SpeechLion accepts various commands spoken by the user which produce fake keyboard and mouse actions on the desktop. Because of this, SpeechLion can in theory perform any actions a user sitting at the keyboard can. This does not require any modification of the application programs being controlled.
While SpeechLion's lowest-level keyboard and mouse commands are useful for ad-hoc circumstances, a usable speech application needs customized commands for various applications. For example, to switch to the next window, the user could say "key alt tab" and SpeechLion would generate the alt-tab key sequence, which would cause the windowing system to bring the next window to the foreground. However, it is much easier for the user to say "next window" for that action. An even better example is Emacs: saying "key control x-ray, key control foxtrot" to open a file is much more tedious than simply "open file".
SpeechLion runs from its main directory with the following command:
Place your mouse pointer in your Firefox window and speak the following commands. Be sure to leave a short pause in between to allow them to be recognized and acted upon by your browser:
- "browse google"
- "show help"
- "new tab"
- "browse slashdot"
- "page down"
- "browse yahoo"
- "scroll down"
- "close tab"
Hover your mouse pointer over a link and say "mouse click". Let go of your mouse and say "mouse down". Put your mouse in a text entry box and say "key alpha". Now try "key back space".
The grammar files themselves are the best documentation. They are in JSGF (Java Speech Grammar Format). At any time, you may say "show help" or "display help" and SpeechLion will display a random set of example sentences that are valid in the current mode. It is not an exhaustive list.
There are several modes available. Each mode is entered by saying its name followed by mode. For example, "command mode", "spelling mode". The exception is off mode, which is entered by saying "microphone off". To return to command mode from microphone mode, say "microphone on".
- command mode - the workhorse mode, all commands available, including browsing commands. Emacs commands are not available.
- emacs mode - similar to command mode, but emacs commands are available instead of browsing commands.
- shell mode - provides some additional commands for use of the Unix shell.

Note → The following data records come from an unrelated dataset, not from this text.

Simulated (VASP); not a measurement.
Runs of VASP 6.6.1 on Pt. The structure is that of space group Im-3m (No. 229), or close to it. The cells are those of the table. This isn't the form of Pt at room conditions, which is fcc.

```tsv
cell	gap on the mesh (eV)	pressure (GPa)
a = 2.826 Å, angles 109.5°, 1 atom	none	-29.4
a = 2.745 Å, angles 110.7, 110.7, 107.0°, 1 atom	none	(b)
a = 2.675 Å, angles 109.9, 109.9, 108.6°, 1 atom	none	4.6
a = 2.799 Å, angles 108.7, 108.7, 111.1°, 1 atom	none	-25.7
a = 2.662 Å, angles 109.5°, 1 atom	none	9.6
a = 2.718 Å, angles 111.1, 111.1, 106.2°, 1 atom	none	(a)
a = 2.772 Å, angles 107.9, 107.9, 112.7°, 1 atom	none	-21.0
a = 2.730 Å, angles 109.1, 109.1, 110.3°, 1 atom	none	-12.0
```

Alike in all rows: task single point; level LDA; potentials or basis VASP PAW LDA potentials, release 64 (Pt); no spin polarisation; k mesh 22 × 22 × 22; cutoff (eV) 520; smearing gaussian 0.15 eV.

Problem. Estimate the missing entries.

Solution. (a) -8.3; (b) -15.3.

- spelling mode - great for spelling words quickly
- mousing mode - faster multiple mouse commands
- off mode (microphone off) - limited recognition, goes back to command mode when "microphone on" is said
- dictation mode - not implemented yet
Displays helpful representative list of possible sentences that can be recognized in the current mode.
- show help
- display help
Examples of the browser grammar:
- browse google
- scroll up
- scroll down
- page up
- new tab
- close tab
Examples of the windows grammar:
- next window
- previous window
- minimize window
- close window
Examples of the emacs grammar:
- open file
- save file
- kill word
- kill line
- line up
- line down
- page up
- page down
Examples of the shell grammar:
- long directory
- dot dot
These are examples from the keys grammar:
- key alpha -> a
- key shift alpha -> A
- key up -> up arrow
- key alt tab -> alt-tab
- key control charlie -> ctrl-c
- spell capital bravo oscar x-ray -> Box
For each key command, a single logical keypress is generated which may consist of several modifiers and a normal key. For each spell command, an entire list of alphabetic and whitespace keys may be given, in addition to a "capital" modifier for any of them.
As is apparent, SpeechLion uses the NATO Phonetic Alphabet for specifying alphabet characters. This is much more accurate than trying to recognize the difference between "m" and "n". SpeechLion can also recognize the standard letter names, though this has a price in accuracy since many letters sound similar.
Spelling mode allows the same letters as the "spell" command, but "spell" is not needed. It is convenient for spelling names, etc.
These are examples from the mouse grammar:
- mouse click -> left button click
- mouse right click -> right button click
- mouse double click -> double click left button
- mouse up -> move pointer up 15 pixels
- mouse north -> move pointer up 15 pixels
- mouse southeast -> move pointer diagonally 15 pixels
- mouse press -> left button click (useful for dragging)
- mouse right release -> right button release (end drag)
- mouse scroll up -> scroll wheel up (away from user)
- mouse scroll down -> scroll wheel down (toward user)
Mousing mode allows a sequence of mouse commands to be given without the "mouse" prefix.
- volume up
- volume down
- volume mute
- volume unmute
- ssh server
- ssh theater
Say "repeat n" where n is a number from 2 to 9. Then the next command will be repeated that many times. This is mainly useful for repeated keys or larger mouse movements.
TTS Grammar (Acknowledgements)
Say "acknowledge off" to turn off spoken acknowledgements via the FreeTTS text-to-speech synthesizer.
Say "acknowledge on" to turn spoken acknowledgements back on.